The daughter of a Japanese mother and a white father, the play’s protagonist Hiro grew up in Kentucky but has made a life in New York City where she has distanced herself from a troubled childhood that included the alcoholism of her father, the acquiescence to domestic abuse by her mother and her younger sister's attempt to find refuge from it all in an early marriage and her evangelical faith. All these circumstances collide when her mother's worsening condition causes Hiro to return home.

Granted all this is the stuff from which Lifetime movies get made but Winkler, herself a transplanted southerner and the daughter of interracial parents (click here to read more about her), wrote the play during her own mother’s chemotherapy sessions and it pulses with an authenticity and a generosity of spirit steeped in that lived experience. 

And although laced with wry humor, God Said This also dares to ponder serious questions about what it means to live a good life or to have a good death. In the process, the play admirably manages to sidestep every conventional trope it encounters.

The white guy from high school that Hiro hooks up with during her visit home isn’t a good-ole-boy redneck. Sophie’s born-again faith isn’t ridiculed. And the women’s ethnicity isn’t the determining factor in their identity. What we get instead is just recognizable people who, like all of us, are just doing what they can to play the cards life has dealt them.
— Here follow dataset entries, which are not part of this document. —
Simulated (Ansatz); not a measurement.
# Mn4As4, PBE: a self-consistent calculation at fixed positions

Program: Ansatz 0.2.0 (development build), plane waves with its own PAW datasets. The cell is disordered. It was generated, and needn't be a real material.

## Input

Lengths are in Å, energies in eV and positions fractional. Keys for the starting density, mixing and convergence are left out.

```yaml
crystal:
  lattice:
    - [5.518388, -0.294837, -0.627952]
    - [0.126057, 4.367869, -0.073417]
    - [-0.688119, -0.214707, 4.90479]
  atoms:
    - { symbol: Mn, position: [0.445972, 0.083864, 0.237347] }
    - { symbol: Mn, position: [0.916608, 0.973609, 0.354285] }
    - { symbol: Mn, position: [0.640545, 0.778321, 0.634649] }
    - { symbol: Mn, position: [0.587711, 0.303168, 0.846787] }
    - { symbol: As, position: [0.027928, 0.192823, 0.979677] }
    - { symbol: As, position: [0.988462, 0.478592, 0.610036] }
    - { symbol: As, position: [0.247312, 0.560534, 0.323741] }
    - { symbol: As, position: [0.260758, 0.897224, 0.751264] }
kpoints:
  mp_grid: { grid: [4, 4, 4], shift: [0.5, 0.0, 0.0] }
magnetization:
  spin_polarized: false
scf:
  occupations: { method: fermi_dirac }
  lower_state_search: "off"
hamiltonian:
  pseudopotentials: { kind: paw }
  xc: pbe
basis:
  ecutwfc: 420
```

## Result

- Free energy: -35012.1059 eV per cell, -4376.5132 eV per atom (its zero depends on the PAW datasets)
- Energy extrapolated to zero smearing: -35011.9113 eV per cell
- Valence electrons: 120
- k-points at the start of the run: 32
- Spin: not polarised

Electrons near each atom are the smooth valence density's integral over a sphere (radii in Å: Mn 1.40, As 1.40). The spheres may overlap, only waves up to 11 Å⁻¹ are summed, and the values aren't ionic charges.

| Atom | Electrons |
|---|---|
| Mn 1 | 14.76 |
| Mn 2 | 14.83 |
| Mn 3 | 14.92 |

The result isn’t the kind of genre-pushing play that gets critics cheering (only a half dozen middling reviews can be found on the aggregation site Show Score) but God Said This is a fresh riff on an old standard and it's easy to see why it won last year’s Yale Prize for Drama, awarded annually to an emerging playwright (check here to read about that).

This Primary Stages production directed by Morgan Gould offers a lovely showcase for the play, filled with entertaining performances, especially from Tom Coiner as the high school friend and Ako as the mother. It’s running at the Cherry Lane Theater only through Feb. 15 17 but if you can, you should see it.